By Pam Martens and Russ Martens: December 8, 2016
Lawyers representing traders who allege they were ripped off by a group of colluding global banks filed eye-popping evidence in a Manhattan Federal Court yesterday showing that even as global banks were being criminally probed for rigging currency markets, they continued to engage in rigging the silver market, with a UBS trader referring to the group as the “mafia.”
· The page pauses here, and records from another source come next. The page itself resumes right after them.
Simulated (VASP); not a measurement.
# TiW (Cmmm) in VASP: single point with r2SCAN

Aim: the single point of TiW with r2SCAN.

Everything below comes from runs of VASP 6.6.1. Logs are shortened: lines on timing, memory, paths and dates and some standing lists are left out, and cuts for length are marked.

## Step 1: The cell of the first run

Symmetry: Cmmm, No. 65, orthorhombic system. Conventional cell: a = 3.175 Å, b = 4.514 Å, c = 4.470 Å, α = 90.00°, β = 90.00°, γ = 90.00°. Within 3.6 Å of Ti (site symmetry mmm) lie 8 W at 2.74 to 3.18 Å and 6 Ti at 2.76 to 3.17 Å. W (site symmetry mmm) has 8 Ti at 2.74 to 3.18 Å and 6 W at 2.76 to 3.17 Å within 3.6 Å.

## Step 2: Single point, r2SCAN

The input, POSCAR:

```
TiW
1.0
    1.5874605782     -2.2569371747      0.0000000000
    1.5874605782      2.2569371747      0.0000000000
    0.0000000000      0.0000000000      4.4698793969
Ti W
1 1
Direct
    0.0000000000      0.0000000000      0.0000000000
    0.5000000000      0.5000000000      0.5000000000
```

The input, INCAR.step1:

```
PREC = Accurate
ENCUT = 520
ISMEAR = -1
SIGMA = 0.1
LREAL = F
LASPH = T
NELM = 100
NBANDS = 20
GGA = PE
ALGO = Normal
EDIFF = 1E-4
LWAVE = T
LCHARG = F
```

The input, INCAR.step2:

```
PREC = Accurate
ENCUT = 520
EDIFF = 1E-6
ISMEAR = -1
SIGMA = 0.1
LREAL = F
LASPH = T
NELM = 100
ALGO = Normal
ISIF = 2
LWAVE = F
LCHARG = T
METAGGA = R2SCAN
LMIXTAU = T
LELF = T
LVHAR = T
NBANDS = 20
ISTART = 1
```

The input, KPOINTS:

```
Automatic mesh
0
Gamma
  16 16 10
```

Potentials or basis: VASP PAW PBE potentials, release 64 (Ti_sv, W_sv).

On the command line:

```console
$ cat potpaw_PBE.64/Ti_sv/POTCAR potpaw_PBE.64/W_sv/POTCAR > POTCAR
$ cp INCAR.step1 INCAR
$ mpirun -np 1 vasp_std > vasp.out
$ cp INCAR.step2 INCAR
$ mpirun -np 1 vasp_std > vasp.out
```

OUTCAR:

In order to settle the charges against it in the matter, yesterday’s filing shows that the beleaguered Deutsche Bank turned over to the plaintiffs’ attorneys “more than 350,000 pages of documents and 75 audio tapes” that implicate other banks in a very serious way. In addition to banks previously named in the lawsuit (Deutsche Bank, HSBC, The Bank of Nova Scotia and UBS), trader conversations captured in the material provided by Deutsche Bank seriously implicate Barclays, Standard Chartered, BNP Paribas Fortis and Bank of America/Merrill Lynch.
According to yesterday’s filing, a trader conversation on June 8, 2011 went like this:
UBS [Trader A]: im gonna sell a lil more we need to grow our mafia a lil get a third position involved
Deutsche Bank [Trader B]: ok calling barx10 [Barclays]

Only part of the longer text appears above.